By: Katherine Snyder
Blog Category: Religion & Race
Predatory lending practices target members of minority races disproportionately, leaving them disproportionately vulnerable. Ads for cash-now pay check advances that have hefty interest rates and short repayment time periods are conspicuously absent from areas where affluent white people live while opportunities for reasonable interest rates and mortgages with banks as opposed to subprime lenders are harder for people of color to attain. Different communities have started to fight back against these unfair practices, many centered around faith-based initiatives.
People of Latino/a heritage are familiar with the tradition of lending circles, called tandas or cundinas in Mexico. African Americans and people from almost every culture have different names for these groups all over the globe. Churches and faith-based service initiatives can be the foundation for the Latino and Black communities as well as for recent immigrant communities alike. These lending circles allow people from the community to come together, contribute a set portion of their paycheck to a common fund managed by one member of the group. In turn each member of the group takes turn receiving the proceeds. Depending on where your name falls on the list it acts as a loan or a savings account. People are held accountable by the valuable good will they have established within the community before the transaction and in following through with the payments.
The success of these small community programs is widespread and can provide a person with the shot in the arm they need to make ends meet and keep moving forward while helping them avoid taking on debt and entering an agreement that could trap them in a perpetual cycle of borrowing. Unfortunately, many laws in this area are unclear on their application to this type of lending leaving these people with their credit in limbo. Some non-profits have sought to organize these lending circles in order to give the loans and repayment cycle legal credence so that people are building their credit and actually getting credit for their responsible payment plans. This legitimacy often triggers a licensure requirement and creates more barriers for these people because the non-profits have to require more from the participants and do not have the resources to achieve a lending license.

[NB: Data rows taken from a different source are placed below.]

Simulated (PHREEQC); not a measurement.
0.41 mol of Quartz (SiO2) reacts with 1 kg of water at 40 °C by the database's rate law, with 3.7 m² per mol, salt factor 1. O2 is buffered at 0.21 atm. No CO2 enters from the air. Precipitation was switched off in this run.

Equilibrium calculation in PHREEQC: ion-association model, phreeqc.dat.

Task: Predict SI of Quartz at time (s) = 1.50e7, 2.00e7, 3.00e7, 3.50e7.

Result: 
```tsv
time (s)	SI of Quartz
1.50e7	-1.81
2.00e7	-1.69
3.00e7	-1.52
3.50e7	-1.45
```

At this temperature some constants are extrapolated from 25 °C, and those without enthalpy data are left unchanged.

The Baptist churches as well as Catholic Charities have taken the initiative to combat this issue in several ways. First, the Baptist churches have come together to create a united front in order to lobby for a change in the laws that are allowing predatory lending. The Baptist churches are also seeking to work within their own communities to support their congregations and create opportunities for positive lending opportunities as well as education for borrowers. Catholic Charities has started some domestic microloan projects designed to help people break out of the cycle of borrowing from high-interest payday lenders. Finally, California Sen. Lou Correa has a really innovative approach to regulating these lending circles: if it ain’t broke don’t fix it. He sees the wisdom in allowing people to start building their credit with baby steps without requiring them to jump through giant hoops simultaneously.
The opinions expressed herein are strictly those of the author and do not necessarily reflect the opinions of the Widener Journal of Law, Economics & Race.